Judge Puts Temporary Hold On NYC’s Outer Borough Taxi Plan
In a decision that could leave New York City with a $1.46 billion hole in its budget, a judge has nixed a plan to expand taxi service outside Manhattan
Manhattan state Supreme Court Justice Arthur Engoron issued his ruling Friday. He put the plan temporarily on hold in June, after owners of the city’s signature yellow taxi fleets sued.
Mayor Michael Bloomberg said the plan would make travel safer, easier and cheaper for millions of people, and make the city more than $1 billion. Yellow cab owners said it would cut their business.

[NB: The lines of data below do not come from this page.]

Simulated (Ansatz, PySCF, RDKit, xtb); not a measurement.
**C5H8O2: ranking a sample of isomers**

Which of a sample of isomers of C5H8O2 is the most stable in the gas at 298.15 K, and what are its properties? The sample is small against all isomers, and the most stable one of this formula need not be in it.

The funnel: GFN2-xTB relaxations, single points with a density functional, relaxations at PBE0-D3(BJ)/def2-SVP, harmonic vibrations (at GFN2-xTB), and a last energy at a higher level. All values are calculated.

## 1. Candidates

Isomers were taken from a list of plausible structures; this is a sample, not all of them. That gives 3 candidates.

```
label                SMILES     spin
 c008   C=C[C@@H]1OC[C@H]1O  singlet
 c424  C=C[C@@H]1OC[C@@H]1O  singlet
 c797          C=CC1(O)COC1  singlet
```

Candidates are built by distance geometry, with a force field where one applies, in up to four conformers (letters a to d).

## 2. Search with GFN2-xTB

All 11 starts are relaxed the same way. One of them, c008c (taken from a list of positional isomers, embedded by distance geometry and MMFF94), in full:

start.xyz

The plan would let the city sell 18,000 permits and allow livery cabs to pick up passengers who hail them on streets in upper Manhattan and the other four boroughs. Currently, only yellow cabs are permitted to do that.
Taxi and Limousine Commission head David Yassky called the ruling “disappointing,” adding “we will appeal right away,” in a message posted on Twitter.
Yassky said yellow taxi owners can’t argue that medallion values would drop because they didn’t after the outer-borough plan was approved.
“Obviously the marketplace doesn’t think that allowing a borough taxi to pick up in Brooklyn, Queens or Bronx hurts yellows at all,” Yassky said.
Fernando Mateo, spokesman for the NYS Federation of Taxi Drivers, said the decision brings relief to medallion owners and livery cabs. They are currently working the outer boroughs and don’t want to risk street hails without added security measures, he said.
“The ruling that this judge made will save two industries in jeopardy of being destroyed,” Mateo said, adding the city needed to find a better way to bring taxi service to those who need it.
Bhairavi Desai, of the New York Taxi Workers Alliance, also expressed concern and cautioned against any new proposal that could potentially “throw drivers under the bus and pit taxi and livery drivers and riders against each other.”
Meanwhile, Michael Cardozo, of the New York City Law Department, said “We are deeply disappointed by the Court’s decision, and will be filing an immediate appeal. We are confident that the appellate court will uphold the state law.”